Homework 2

Last updated: Mon, 31 Oct 2022 11:51:16 -0400

Out: Mon Sep 26, 00:00 EST Due: Sun Oct 02, 23:59 EST

This assignment explores nondeterministic finite automata (NFAs) and combining automata.

Homework Problems

1. NFA Formal Description (5 + 5 = 10 points)

2. DFAs vs NFAs (4 + 2 + 5 = 11 points)

3. Proving a Closed Operation For Regular Languages (8 points)

4. README (1 point)

Total: 30 points

Submitting

Submit your solution to this assignment in Gradescope hw2. Please assign each page to the correct problem and make sure your solutions are legible.

A submission must also include a README containing the required information.

1 NFA Formal Description

1. Recall that a NFA’s formal description has five components, e.g. N = (Q,\Sigma,\delta,q_{start},F), where \delta:Q\times\Sigma_\varepsilon\rightarrow\mathcal{P}(Q) is the transition function mapping a state and input symbol (or no symbol, in the case of an empty transition) to a set of states.

   Come up with a formal description for the following NFA:

   

2. For each of following computations, say whether it represents an accepting computation or not. If so, give a possible sequence of states representing the accepting computation. If not, explain why:

   1. \hat{\delta}(q1,1001)

   2. \hat{\delta}(q2,1001)

   3. \hat{\delta}(q1,100)

   4. \hat{\delta}(q1,00)

   5. \hat{\delta}(q4,\varepsilon)

2 DFAs vs NFAs

1. Explain two possible differences between the formal description of a DFA and the formal description of an NFA.

2. Explain what it means for two machines to be equivalent.

3. Come up with a procedure \texttt{DFA}\!\!\rightarrow\!\!\texttt{NFA} that converts DFAs to equivalent NFAs.
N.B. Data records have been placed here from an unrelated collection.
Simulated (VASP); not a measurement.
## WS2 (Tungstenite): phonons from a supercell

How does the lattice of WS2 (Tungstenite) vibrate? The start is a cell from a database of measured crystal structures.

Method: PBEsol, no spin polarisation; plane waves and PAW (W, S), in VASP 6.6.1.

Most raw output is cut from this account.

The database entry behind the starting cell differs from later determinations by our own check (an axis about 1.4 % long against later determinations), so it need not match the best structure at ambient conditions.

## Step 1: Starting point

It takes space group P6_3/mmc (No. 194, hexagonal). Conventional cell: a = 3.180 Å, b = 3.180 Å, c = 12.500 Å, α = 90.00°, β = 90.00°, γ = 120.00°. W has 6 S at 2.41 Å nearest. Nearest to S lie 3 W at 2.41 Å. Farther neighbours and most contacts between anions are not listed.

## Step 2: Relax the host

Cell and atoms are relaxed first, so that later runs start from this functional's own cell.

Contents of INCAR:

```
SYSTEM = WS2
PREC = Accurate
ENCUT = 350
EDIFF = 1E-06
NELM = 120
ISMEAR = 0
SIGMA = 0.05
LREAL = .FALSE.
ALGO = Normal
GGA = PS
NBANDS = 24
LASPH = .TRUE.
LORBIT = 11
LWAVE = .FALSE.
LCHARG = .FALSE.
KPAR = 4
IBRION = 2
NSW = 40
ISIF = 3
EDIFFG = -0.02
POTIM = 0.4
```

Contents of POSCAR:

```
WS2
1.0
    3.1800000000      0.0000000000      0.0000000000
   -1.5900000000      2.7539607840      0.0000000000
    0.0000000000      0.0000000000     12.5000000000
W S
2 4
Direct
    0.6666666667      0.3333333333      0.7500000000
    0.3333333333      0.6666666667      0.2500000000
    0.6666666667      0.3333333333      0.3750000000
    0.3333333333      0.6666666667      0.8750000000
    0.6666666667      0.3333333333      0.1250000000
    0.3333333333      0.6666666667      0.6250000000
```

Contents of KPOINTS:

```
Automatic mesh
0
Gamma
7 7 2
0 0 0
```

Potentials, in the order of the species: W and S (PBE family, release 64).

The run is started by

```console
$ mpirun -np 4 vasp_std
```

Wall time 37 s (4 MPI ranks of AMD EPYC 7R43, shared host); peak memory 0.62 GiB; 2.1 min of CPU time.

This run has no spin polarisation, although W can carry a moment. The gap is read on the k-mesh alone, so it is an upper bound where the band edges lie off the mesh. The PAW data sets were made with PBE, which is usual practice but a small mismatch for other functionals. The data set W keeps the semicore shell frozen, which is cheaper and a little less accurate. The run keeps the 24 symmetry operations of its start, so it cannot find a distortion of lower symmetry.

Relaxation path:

   This means that given some DFA M = (Q,\Sigma,\delta,q_{start},F) that satisfies the formal definition of DFAs from class, \texttt{DFA}\!\!\rightarrow\!\!\texttt{NFA}(M) should produce some equivalent NFA N = (Q^\prime,\Sigma,\delta^\prime,q^\prime_{start},F^\prime) that satisfies the formal definition of NFAs.

3 Proving a Closed Operation For Regular Languages

Define the following operation, called \mathrm{OP}, on languages:

\mathrm{OP}(B,C)=\{x\mid x\notin B\textrm{ or }x \notin C\}

Prove that \mathrm{OP} is closed for regular languages.

Make sure your answer is in the form of a "Statements and Justifications" table, as explained in lecture (and also Hopcroft Chapter 1).